Daily Progression

Speaking after Monday afternoon's practice session, North Carolina head coach Butch Davis said that it was unquestionably the best workout the team has had so far in camp.
The Tar Heels won't start hitting until Thursday---their fifth practice of training camp took place Tuesday morning---but Davis expressed optimism that the team has made a little bit of progress after a bit of a sluggish early start Friday and over the weekend.
"I guess probably the best way to maybe kind of start is to talk a little bit about how practice was (Monday)," Davis said. "I felt like---and I told the players at the end of practice when I called them up---I said that this was legitimately, probably the first really good practice that we've had since training camp started."
"Early it took some time---guys feeling their way, freshmen not maybe necessarily knowing the speed, the tempo of the drills and how we go about doing things."
"I thought the practice today was outstanding. I thought that the effort was really good," Davis added. "I thought the leaders and the seniors on the football team really pushed everybody."
"The speed in which we were able to practice and the number of plays that we made during practice was very good."
Davis gave praise to several veterans and younger players for their efforts.
"In the receivers today Joshua Adams and Dwight Jones made some really, really good plays today. I thought Ryan Taylor at tight end and H-Back made some very good plays today," he said.
"Shaun (Draughn) and Ryan (Houston) ran the ball really well, but the guy that really ran good today was Johnny White," Davis added. "Defensively Deunta Williams made some outstanding plays in the secondary, as did some of the young guys."
Davis also made specific note about a key member of the team that doesn't get talked about very much---place kicking holder and special teams mainstay Trase Jones.

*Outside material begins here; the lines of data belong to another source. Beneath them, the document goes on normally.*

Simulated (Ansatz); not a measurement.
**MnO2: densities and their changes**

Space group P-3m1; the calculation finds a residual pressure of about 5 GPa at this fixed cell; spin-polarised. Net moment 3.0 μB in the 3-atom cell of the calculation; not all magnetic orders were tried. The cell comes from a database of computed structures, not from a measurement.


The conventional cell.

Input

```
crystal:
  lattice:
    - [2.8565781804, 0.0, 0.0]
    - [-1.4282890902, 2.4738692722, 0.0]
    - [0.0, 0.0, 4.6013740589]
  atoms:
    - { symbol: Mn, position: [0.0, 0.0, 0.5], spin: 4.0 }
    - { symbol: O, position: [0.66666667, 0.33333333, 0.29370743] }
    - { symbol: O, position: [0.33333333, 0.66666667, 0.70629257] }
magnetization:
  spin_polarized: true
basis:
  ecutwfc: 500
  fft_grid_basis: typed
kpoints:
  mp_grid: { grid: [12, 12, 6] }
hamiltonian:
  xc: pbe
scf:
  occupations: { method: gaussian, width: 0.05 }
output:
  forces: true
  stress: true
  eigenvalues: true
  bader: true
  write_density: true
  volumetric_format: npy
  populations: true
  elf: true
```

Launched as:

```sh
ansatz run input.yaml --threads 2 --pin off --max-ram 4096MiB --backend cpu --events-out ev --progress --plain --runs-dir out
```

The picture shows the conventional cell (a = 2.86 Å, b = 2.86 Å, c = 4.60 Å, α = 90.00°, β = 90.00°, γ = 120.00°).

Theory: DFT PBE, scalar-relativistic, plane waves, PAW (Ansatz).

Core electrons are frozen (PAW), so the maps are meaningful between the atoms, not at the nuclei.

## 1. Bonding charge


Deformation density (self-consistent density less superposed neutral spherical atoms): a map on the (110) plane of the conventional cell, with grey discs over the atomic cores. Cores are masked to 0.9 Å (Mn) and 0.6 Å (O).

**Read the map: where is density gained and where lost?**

A former walk-on, Jones is now one of 23 scholarship seniors on the North Carolina roster, and Davis expanded on his value to the Tar Heels.
"You have to have guys in your program like Trase," he said. "When you think about here's a guy that came in from high school, he was a quarterback. He's come in and he's returned punts in games for us."
"He's a holder and does a phenomenal job," Davis continued. "I mean, Casey (Barth) has the utmost trust and respect and belief that he's going to do that very well. He's played roles on other special teams for us."
Davis feels that Jones would have been on scholarship at UNC much earlier in his career had the rules allowed him to make such a player a bigger priority in high school.
"With the reduction of the number of scholarships from the days when you had 150, 135 guys on scholarship, there's no question a guy like Trase would be on scholarship (from the beginning) because of his value to the football team," he said.
Davis says that there are several positions within the UNC roster where fierce competition could lead to some reconsideration as to who starts over the course of training camp.
Even with the overwhelming majority of last year's starters returning, there are young players staking their claim for time on the field.
"We're starting to have some real significant position competition," he said. "There's some guys that are pushing some people, and some of that push is coming from guys, some have been here for a little while and we needed them to step up, and some are from some of the new guys."
The Tar Heels have made special teams a particular focus in the first few days of camp, focusing on situational aspects of the game that could make a big difference on gamedays.
We've spent for the last four practices, we spent some significant amount on introducing some of our special teams stuff," Davis said. "We worked exclusively (Monday) on punt protection and cover, and it's an area that we didn't feel like that we did as well as we did last year as we needed to do, so we've tried to add a little bit of an extra there."
Davis seems to have a genuine sense of ease in terms of this team's overall experience and football knowledge---making it so the coaches can expect more out of them this August.
But he firmly states that the Tar Heels will never let anything get out of the way of teaching fundamental football this time of year.
"I think that we don't have to always try to preach about the expectations of what we want out of every single practice. We don't have to go back to Square One, to start over," he said.
"Clearly we're so much further advanced just simply because of the carry-over---guys that have played in games, guys that have played the schemes, older guys that can teach younger guys. It's a dramatic difference."
"But we'll never, ever get away in training camp from the emphasis on fundamentals," he added.
"If you're not fundamentally sound it doesn't really matter how many schemes and 'X's' and 'O's' you can draw up. You've got to be good at tackling, blocking, and making sure that you're fundamentally sound."
While building solid fundamentals and good football habits is naturally a core focus of any training camp, another big component is trying to build quality depth across the board.
"That's one of the goals. We talked before that training camp started---one of the goals of these 29 practices was to create more depth on this football team at a variety of positions," he said.
The Tar Heels switched Tuesday and Thursday's practice sessions in order to better accommodate the intense heat expected in Chapel Hill in the coming days.
Instead of practicing in the mid-afternoon, the sessions were pushed up to the morning hours on those particular days.